Winter has arrived, but Rabbit has gotten lucky: he's found an extra turnip in the snowy field. Then it dawns on Rabbit that his friend Donkey may not be as fortunate, so he deposits the second turnip on her doorstep. Donkey, in turn, leaves the turnip for Goat, who delivers it to the home of Deer, who generously but unwittingly returns the vegetable to its original owner. Once again Rabbit knows the right thing to do: he brings all the animals together for a small winter feast. The artist's naif acrylic paintings, rendered in rich, saturated colors, are particularly effective in conveying both the winter chill and the effort involved in paying it forward; Rabbit and Goat push the prized turnip through the snow with their snouts or heads, while the other animals must navigate deep drifts to make their delivery. Shannon and Dronzek (previously paired for White Is for Blueberry) prove once again that they are likeminded talents, able to tackle a potentially treacly subject with understated earnestness and lyricism. Ages 3-7. (Nov.)

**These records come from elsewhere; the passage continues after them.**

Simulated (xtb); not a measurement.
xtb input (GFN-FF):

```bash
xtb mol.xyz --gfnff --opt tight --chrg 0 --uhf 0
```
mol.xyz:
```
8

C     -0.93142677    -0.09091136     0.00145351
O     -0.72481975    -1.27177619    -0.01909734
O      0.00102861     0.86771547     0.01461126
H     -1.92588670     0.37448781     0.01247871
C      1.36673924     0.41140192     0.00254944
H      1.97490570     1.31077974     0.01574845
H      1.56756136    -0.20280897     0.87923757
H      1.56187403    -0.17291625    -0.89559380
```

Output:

Copyright 2007 Reed Business Information
School Library Journal

PreS-K
This story of sharing and caring for one's neighbors begins as Rabbit goes out to collect food to sustain himself through the coming winter storm. He has some good fortune and decides to give an extra turnip to his friend Donkey. Donkey is away but when she returns home, she finds the turnip and, knowing she has enough to eat, she, too, passes it on. With each consecutive house, the gift is deemed more than enough and eventually makes its way back to Rabbit. He exclaims, "I don't know who to thank . . . .But I know just who to share it with!" This folktale, with versions found in many cultures, is well told and richly illustrated. The appealing acrylic art supports the simple text and enhance the story. This title also includes an author's note and Chinese calligraphy glossary. A terrific seasonal storyhour selection.
—G. Alyssa ParkinsonCopyright 2006 Reed Business Information.

Kirkus Reviews
Shannon takes an ancient folktale and shapes it into quite a nice little winter story. Though it's cold and snowy, Rabbit finds not one but two turnips. One is enough for him, so he rolls the other over to Donkey's house and leaves it outside the door for her. Donkey comes home with a potato, and concerned that Goat is always hungry, leaves the turnip for him. Goat has a cabbage, so brings the turnip to Deer; and she, satisfied with her carrot, leaves the turnip outside Rabbit's door. The next day, Rabbit shares the turnip all around. Dronzek makes a lovely border of turnips, with the Chinese ideograms for the names of the animals, as a leitmotif; her shapes are soft, rounded and sculptural and the snow is deep and soft. The animals have expressive faces and move the gift of the turnip around by pushing, butting and rolling. In a graceful author's note, Shannon traces what he can of the misty origins and multiple versions of this story. A low-key but lovely winter tale. (Picture book. 3-7)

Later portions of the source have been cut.